With each erosion of its amateurism, each time it takes a sandblaster to everything that makes it great, college football has a way of pulling you back in.
Part of that is because it’s so entertaining, a way for excellent athletes to do extraordinary things against good but decidedly less-excellent athletes, and for good coaches to outwit bad ones. Because the talent level is so disparate, the game’s mechanisms are easier for most fans to actually understand what’s going on, and upsets become more likely.
The other attraction, of course, is pure spite. A Minnesota college football fan, for instance, won’t just root against Wisconsin or Iowa when they’re playing the Gophers; if they see on the score feed at the bottom of the screen that Purdue or Northwestern is beating the Badgers or Hawkeyes early, they’ll scroll the channel guide to find that game and hate-watch it.

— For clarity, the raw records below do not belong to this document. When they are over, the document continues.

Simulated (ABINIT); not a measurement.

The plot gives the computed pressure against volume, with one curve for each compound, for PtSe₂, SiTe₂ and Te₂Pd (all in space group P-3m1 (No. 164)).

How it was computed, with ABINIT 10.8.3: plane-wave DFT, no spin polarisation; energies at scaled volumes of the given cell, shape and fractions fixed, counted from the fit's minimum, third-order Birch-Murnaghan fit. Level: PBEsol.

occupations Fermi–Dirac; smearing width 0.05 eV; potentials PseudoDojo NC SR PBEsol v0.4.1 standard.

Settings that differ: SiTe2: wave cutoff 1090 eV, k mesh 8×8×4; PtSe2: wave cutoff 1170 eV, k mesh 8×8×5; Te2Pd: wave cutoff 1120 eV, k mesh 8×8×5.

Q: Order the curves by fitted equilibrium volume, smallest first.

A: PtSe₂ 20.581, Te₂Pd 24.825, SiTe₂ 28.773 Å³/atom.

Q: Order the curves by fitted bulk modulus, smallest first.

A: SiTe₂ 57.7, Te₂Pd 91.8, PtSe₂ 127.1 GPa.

College football has abandoned virtually everything it once pretended to be about, but it doesn’t matter — at least not until it begins killing programs outright — because the old canard of amateurism and the old college try isn’t what made college football so irrepressibly endearing to the majority of fans who aren’t yet inveterate gamblers. It’s the fact that we’re all from somewhere and in major college sports, there is always — always! — someone to root against.
And here comes Deion Sanders.
Colorado hasn’t been a consistently relevant program since the mid-1990s, yet the former Dallas Cowboys cornerback has found a way to unite college football fans in 49 states against the Centennial State’s only Power 4 football team.
North Dakota State has a good program and a rabid following at home, but when they played the Buffaloes on Thursday night, that fan base grew exponentially. There were a lot of college football fans rooting for the Bison, and whether they were from North Dakota or Hawaii, they were disappointed when NDSU fell just short in a 31-26 loss.
This in itself isn’t a problem for Colorado. Even people inside Michigan hate Michigan, and neither that nor a cheating scandal stopped the Wolverines from winning the NCAA championship last season. Right now, Sanders is more embarrassment than boon for Colorado on the field — one game into Coach Prime’s second season, they’re 5-8 under his auspices — but off the field, the money and five- and four-star recruits are rolling in. Right now, his 2024 class hasn’t cracked the Top 50 for Rivals or 247sports, but if Sanders can prime the NIL pump and get out of town when either his kids go pro or he wins eight games, this might be a worthy gambit.
Might be.
Because Colorado’s program — and the school by extension — has become a disgrace in the wake of its stance (LOL) on Sanders’ availability to reporters covering the team. In short, Coach Prime and his players answer questions only from media members approved by Coach Prime (it’s in his contract). The current narrative is that Sanders can’t coach and the school is spineless.
The former is up in the air. Most coaches’ first seasons after taking over down programs are rough — Kirk Ferentz was 1-10 in his first season in Iowa City — and Sanders was 27-6 in three seasons at Jackson State. The latter, however, is unmistakably true. And we can go ahead and add the Big 12 Conference, which took the Buffs back in after the Pac-12 crumbled under the weight of conference expansion.
Neither the school nor the Big 12 have so much as sent an email to Sean Keeler, the Denver Post columnist now verboten to Sanders and his players, to explain themselves. CBS Sports also is disallowed from asking questions during team access, and it apparently doesn’t matter which representative is asking — a valuable life lesson for Coach Prime’s players.
Imagine running a taxpayer-funded institution of higher education and selling out your school and the First Amendment of the U.S. Constitution for a football coach of unproven merits who not coincidentally has the emotional intelligence of a teenager.